I have been reading a lot at QDMA and Mossy Oak Gamekeepers, to familiarize myself with common methods.  They both have good information, but neither uses permaculture practices.  

I have a friend of a friend with almost 200 acres here in Minnesota, who is pretty open to my ideas.  We've got plans on planting fruit and nut trees, opening up some of the canopy and removing competitor trees where there are oaks.  He has several 1/4-2 acre fields that he wants to plant food plots.  He's an old-timer and wants to disc, fertilize, round-up everything.  I'm still a permaculture newbie, and am still trying to figure out how to handle food plots. so far I'm suggesting things like clover, chicory to improve the soil, and provide food for the game at the same time.  

creating bedding habitat, and places for the deer to winter is another area I am trying to study.

I could go on and on.  What things are you learning about now?

Chris



That sounds awesome and is basically exactly what my blog is about. One of the goals of my blog is to link the worlds of permaculture with the world of habitat management for wild game such as those in the QDMA community.  I see huge value in both, but also certain issues. In permaculture it is almost all focused on creating systems for vegetable, fruit and nut production for people and also raising domestic livestock. However it largely ignores the renewable food resource of wild game that to me could possibly be a more sustainable food resource than domestic livestock due to the fact that they largely can take care of themselves so that a system geared towards the production of wild game meat would require far fewer inputs. No fences, no supplemental feed, no housing or animals shelters, etc. Also I think if we gear some of our food system towards the production of wild game then this would help improve the habitat of many other wildlife species, some of which are threatened by loss of habitat.

And then there is the Issues with QDMA. The big one being that they use conventional methods of agriculture and forestry to shape wild game habitats focusing on putting in huge costly and potentially damaging inputs like fertilizers, herbicides, irrigation, etc. To me this all seems like too much work to maintain. I would much rather work with nature by using permaculture principles to develop very high quality wild game habitat that is largely self sustaining and would require very little inputs over time.
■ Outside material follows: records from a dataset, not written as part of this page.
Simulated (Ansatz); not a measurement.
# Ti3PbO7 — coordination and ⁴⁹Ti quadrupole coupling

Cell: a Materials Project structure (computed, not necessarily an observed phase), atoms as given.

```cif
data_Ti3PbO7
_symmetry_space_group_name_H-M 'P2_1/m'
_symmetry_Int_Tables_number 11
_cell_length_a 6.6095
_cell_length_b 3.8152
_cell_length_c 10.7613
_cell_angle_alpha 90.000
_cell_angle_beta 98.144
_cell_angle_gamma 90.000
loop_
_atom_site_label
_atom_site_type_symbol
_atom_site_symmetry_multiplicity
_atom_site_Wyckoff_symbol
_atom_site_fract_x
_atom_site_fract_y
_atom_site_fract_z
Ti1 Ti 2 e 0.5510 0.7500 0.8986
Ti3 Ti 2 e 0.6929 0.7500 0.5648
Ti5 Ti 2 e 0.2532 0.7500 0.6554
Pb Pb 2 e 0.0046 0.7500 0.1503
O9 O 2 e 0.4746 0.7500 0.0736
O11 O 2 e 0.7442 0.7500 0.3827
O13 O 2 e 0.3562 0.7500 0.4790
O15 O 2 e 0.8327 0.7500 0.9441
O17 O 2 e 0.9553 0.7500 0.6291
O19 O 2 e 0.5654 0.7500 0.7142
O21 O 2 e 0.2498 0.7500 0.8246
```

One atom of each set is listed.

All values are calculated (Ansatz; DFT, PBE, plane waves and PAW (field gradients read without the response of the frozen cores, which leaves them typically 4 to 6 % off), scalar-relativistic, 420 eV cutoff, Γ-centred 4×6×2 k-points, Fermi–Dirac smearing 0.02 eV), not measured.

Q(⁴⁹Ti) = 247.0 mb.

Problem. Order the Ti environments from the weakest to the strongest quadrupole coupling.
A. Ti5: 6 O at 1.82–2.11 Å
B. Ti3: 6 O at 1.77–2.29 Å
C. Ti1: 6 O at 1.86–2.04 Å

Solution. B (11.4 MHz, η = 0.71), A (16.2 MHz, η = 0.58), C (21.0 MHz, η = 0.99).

But yeah it sounds like you're interested in the same things I'm writing about. I'd reccomend reading all of my blog posts because I think I pretty much cover most of the things you want to do on the property you are working on. You can also comment on my blog and I will respond back if you have any specific questions.  My goal is to help others start doing what I am since there really isn't very much trial and error that's been done yet on these ideas. It's a lot of theory right now, but I am pretty convinced that it could be extremely valuable once implemented. To me it has been proven that permaculture techniques work when it is compared to conventional agriculture so why couldn't it work with creating high quality wild game habitat as well?